Star Wars
immediately exploded into a big cultural phenomenon, yielding an
actual slew of space opera imitators, mostly lower budget imitations
that tend toward cheese or ineptness or both. Something like Space
Mutiny is an example of lazy
ineptness leading to a really funny trainwreck. Then there's low
budget sci-fi comedy, where the ineptness leads to something stale
and unfunny, like 1980's Galaxina.
Plot
So
after an opening title crawl (Star Wars
reference) explaining that its the year 3008, and the police cruiser
Infinity of the United Intergalactic Federation is finishing up a
patrol mission and en route to a new assignment. On the way they get
into an argument and then firefight with a ship that looks like an
actual bird of prey (Star Trek
reference). The Infinity is damaged, the captain eats an egg and
coughs up an alien (Alien
reference) and almost halfway through the movie the actual plot kicks
in: The crew are assigned to recover an item called the Blue Star
(Ahhhhhhhh) from prison planet Altair One on a journey that will take
27 years to complete, so before jumping into cryosleep, the crew jump
into a space whorehouse for some shore leave.
They finally reach
the planet, the sexy robot volunteers to look for the macguffin, gets
captured by a cult of bikers, gets rescued, and then an anticlimactic
fight with the metal-faced guy from the bird ship, and it kind of
ends.
Cast
Galaxina: Dorothy R. Stratten was a
beautiful woman with a depressing story of rising to fame as a
Playboy Playmate and then being murdered-suicided by her insane,
jealous husband shortly before this movie was released. That's the
800lb gorilla in the room for this movie. That said, she was very
attractive and filled out a slinky jumpsuit very well. With regards
to acting? Well, she was a model, and playing a robot, and her
character doesn't speak for most of the movie, so...not that great.

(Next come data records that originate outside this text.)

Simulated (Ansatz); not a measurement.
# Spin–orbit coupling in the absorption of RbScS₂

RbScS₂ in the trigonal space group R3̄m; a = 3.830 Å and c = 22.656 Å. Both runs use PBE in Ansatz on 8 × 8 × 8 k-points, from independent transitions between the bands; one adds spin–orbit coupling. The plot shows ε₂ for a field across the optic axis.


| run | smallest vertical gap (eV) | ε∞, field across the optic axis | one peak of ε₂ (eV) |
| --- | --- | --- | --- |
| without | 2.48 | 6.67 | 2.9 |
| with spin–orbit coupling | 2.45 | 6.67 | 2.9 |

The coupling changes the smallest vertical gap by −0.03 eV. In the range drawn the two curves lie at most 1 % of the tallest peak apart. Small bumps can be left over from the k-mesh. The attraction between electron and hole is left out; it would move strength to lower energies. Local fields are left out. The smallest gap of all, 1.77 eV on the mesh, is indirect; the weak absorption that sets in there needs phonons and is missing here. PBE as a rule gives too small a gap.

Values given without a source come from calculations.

Sgt. Thor: Stephen Macht (the dad from
Monster Squad) plays the grizzled, stogie smoking 2nd
in command of the ship. He gets metal fever falls in love with
Galaxina and tries to touch and kiss her, leading to painful
electric shocks. She eventually reciprocates, reprogramming herself to
be able to speak and to not electrify everyone that touches her.
Buzz: James David Hinton play who I
think is the communications guy. Its not very clear what his role is.
What is clear is his southern drawl, cowboy hat, and Dodgers jersey
with the sleeves cut off. Ha ha. Isn't it funny that Dodgers jerseys
still exist a thousand years in the future? Comedy!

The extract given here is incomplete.